Kaleidoscope

Kaleidoscope … for me, the word calls up images of floating, ever-changing designs –- beautiful patterns and shifting brilliant colors. I love the way my view is shaped in the eye-piece of that small silver tube sitting on the corner of my desk.

My vision shifts with every twist, or change in lighting as I aim at different sources.

Flowers bloom, starbursts cluster and then explode into new designs, patterns contract and then inflate with constant surprise. It’s beautiful. It’s magical. It’s my own private, tiny window into pleasure – into possibility.

If all of that seems a bit too much credit for a simple toy-like device that doesn’t accomplish anything except to rearrange, refract and reflect bits and pieces of ‘stuff’ through a finite field of view … allow me to explain.

My kaleidoscope is made with two tubes. The smaller one is sealed, full of liquid (most likely mineral oil) with fragments of colored glass, beads, tiny hearts, stars, and other random miniature bits floating in it.

A mirror is embedded in the larger viewing tube, somewhere between the eye-piece (at one end), and a hole through the sides (at the other end). The smaller tube slides through.

Slowly flowing bits float by the mirrored view, creating original designs –refracted in endless reflection.

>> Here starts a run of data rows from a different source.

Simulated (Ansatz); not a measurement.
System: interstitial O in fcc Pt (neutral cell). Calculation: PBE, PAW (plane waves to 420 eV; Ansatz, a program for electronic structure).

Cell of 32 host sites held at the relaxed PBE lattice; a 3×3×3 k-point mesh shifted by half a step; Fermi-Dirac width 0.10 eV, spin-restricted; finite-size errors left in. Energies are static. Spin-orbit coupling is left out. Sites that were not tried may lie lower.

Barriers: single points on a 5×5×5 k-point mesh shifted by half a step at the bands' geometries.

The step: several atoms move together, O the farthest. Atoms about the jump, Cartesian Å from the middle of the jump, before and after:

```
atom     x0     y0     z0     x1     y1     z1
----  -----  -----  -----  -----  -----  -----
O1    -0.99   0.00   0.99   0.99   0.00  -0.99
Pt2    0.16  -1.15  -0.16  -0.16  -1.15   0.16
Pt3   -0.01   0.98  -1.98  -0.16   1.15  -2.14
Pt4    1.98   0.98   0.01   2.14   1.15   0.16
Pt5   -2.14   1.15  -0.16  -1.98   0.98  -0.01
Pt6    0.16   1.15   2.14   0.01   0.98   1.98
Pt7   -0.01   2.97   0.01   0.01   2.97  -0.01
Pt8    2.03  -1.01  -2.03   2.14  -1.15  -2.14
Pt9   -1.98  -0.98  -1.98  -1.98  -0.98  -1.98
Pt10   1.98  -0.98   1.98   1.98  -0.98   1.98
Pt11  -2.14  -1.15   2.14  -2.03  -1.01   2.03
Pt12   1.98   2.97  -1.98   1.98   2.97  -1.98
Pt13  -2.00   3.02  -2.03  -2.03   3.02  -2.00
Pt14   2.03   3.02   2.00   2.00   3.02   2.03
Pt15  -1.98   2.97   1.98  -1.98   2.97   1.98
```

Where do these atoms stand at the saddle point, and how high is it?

Each tiny bit has its own shape and color. Each falls through the oil in its own float cycle, depending on its size, the angle at which I’m holding the tube – or the speed in which I twist, turn, lift or drop it. The design possibilities seem endless. My thoughts are inspired  to float from hard reality – to a softer kaleidoscopic view.

If I imagine my life and times to be like the oil … and my current circumstance, my past experience, and my future concerns, to be like the tiny bits floating within it – then I can observe changing patterns and appreciate different design possibilities.

A particular shard of glass could be painful if stumbled upon with naked vulnerability.

Yet that same shard, placed within the viewing tube of my kaleidoscope, might offer brilliant color and contribute to new designs as it falls.

Furthermore, its impact on the patterns I see could change, depending upon the angle at which I choose to hold it, or the speed and direction in which I choose to turn it for viewing.

I’m also reminded that the biggest ‘stuff’ of my life, is still in miniature, from God’s point of view. He’s bigger than anything that concerns me – and whatever comes, the design possibilities are endless.

I have an impact on the patterns (free will), depending on how I hold, turn, and present my circumstances – but with Divine Design, as I trust His workmanship, all is (or will be) beauty.

I may need to change my point of view. My kaleidoscope works to remind me of such possibility.

“And we know that all things work together for good to those who love God, to those who are the called according to His purpose.”    Romans 8:28 (NKJV)

May you be encouraged and reminded too.